What is negative gearing?

In most cases, negative gearing affects someone who has borrowed money to purchase an investment property, but the interest on the loan is more than the income they receive in rent, meaning the investor makes a loss for the first few years until they reduce their loan amount, or they increase the rent they receive.

Under current tax laws, this loss can then be deducted from other income, in most cases the investors wage from their ‘day job’, reducing their overall taxable income in that financial year.

Positive gearing is what happens when the interest on the loan is lower than the net rental income. In this case the investor is liable to pay tax on this income at their marginal tax rate.

Why do investors use negative gearing?

Obviously, a property investor’s aim is to make money from their rental property in the long term. The idea is that any losses will be short term and outweighed by long-term capital gains. A landlord normally expects rental income to increase over time as the property rises in value and inflation plays its part. A negatively geared property normally becomes positively geared as time goes by.

The debate on negative gearing

As we approach the federal election, you can expect the volume on the debate about negative gearing to go up a notch or two. Whilst the full details of the Labor party’s policy are yet to be fully laid out, they have made clear that they plan to cut back on the ability of property investors to use negative gearing as a means of getting their foot in the property market. Some people think this will improve affordability levels for those first home buyers who are struggling to buy their first home, other are less sure about this. Other people are concerned about setting a precedent that actively discourages Australians from securing their own long-term retirement plans by setting the barriers too high for first time investors. We’ll leave you to make up your own mind on what this may mean.
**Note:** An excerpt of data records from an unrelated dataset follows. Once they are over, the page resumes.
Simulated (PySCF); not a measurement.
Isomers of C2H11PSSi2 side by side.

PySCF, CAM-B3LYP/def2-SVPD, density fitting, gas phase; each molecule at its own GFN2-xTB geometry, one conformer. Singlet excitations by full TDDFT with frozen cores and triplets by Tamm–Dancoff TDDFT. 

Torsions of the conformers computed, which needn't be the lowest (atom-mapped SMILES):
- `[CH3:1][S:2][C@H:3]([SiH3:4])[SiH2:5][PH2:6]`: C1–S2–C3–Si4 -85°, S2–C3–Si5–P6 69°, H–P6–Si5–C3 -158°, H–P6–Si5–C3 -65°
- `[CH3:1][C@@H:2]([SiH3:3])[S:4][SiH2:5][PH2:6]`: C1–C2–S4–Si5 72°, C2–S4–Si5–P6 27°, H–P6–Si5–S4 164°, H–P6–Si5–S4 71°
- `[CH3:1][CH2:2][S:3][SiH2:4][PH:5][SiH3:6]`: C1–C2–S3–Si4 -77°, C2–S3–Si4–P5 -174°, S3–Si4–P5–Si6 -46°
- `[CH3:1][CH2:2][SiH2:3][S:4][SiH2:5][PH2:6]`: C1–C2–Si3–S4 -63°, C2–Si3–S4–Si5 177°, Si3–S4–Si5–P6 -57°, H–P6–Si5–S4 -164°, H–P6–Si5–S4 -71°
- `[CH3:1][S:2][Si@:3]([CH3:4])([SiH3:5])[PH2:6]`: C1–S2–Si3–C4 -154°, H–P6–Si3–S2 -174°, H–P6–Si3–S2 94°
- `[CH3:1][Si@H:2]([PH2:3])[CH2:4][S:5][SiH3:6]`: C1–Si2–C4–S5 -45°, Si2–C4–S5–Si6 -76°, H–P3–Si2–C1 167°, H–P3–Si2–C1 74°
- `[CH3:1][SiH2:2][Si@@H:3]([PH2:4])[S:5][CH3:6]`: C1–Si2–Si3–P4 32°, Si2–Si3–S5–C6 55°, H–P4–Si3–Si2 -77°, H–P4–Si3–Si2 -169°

Important questions on negative gearing

No matter what your political beliefs or financial position, there are two important questions that we think need to be answered as this debate moves forward, and we hope to see some answers before the vote takes place.

  1. If we are going to discourage Australian ‘mums and dads’ from becoming property investors, who is going to provide all the rental accommodation that our growing population will need? After all, if rents go up in the face of a shortage of available rental properties, that will actually make it harder for them to save a deposit for their first home, not easier.
  2. Why should property investors be treated differently from every other profit-making venture which can claim its interest costs as a deductable business expense?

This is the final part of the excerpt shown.